DDTC and BIS have issued their respective proposed rules on “harmonizing” the definitions in the ITAR and EAR. Although there are numerous revisions to definitions of terms including the highly-anticipated cloud computing provisions, I certainly wouldn’t call this a harmonization of terms.

For example, BIS and DDTC still have separate terms for the following:

  • Foreign Person vs. Foreign National
  • Public Domain vs. Publicly Available
  • Technical Data vs. Technology

There are, however, some very interesting bits in the rules. Below are my initial notes and highlights of important provisions in the proposed rules along with a very handy “Project Harmonization Chart”chart from BIS which shows comparable regulatory text side-by-side for convenience.

Don’t forget that comments to these rules must be submitted by August 3, 2015 so get reading!

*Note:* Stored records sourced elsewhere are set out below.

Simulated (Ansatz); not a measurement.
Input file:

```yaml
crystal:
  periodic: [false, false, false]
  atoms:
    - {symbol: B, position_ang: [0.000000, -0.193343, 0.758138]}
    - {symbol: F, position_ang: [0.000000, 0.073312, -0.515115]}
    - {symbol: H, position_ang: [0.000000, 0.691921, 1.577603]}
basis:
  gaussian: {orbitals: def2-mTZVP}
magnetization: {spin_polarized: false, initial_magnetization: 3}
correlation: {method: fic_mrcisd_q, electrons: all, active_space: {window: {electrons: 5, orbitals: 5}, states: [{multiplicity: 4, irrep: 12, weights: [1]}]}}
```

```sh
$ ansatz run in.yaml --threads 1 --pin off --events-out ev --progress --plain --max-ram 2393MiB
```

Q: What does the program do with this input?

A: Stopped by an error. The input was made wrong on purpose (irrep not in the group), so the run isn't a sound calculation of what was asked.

Notes and Comments on Proposed Rules

Note: emphasis and highlighting is my own and not from the rules themselves. I’ve hopefully arrange the comments in such a way as to juxtapose similar concepts and highlight differences that still exist between the two agencies and their respective sets of regulations.

(ITAR) Public Domain

The Department proposes to revise the definition of “public domain” in ITAR § 120.11 in order to simplify, update, and introduce greater versatility into the definition. The existing version of ITAR § 120.11 relies on an enumerated list of circumstances through which “public domain” information might be published. The Department believes that this definition is  unnecessarily limiting in scope  and insufficiently flexible with respect to the continually evolving array of media, whether physical or electronic, through which information may be disseminated.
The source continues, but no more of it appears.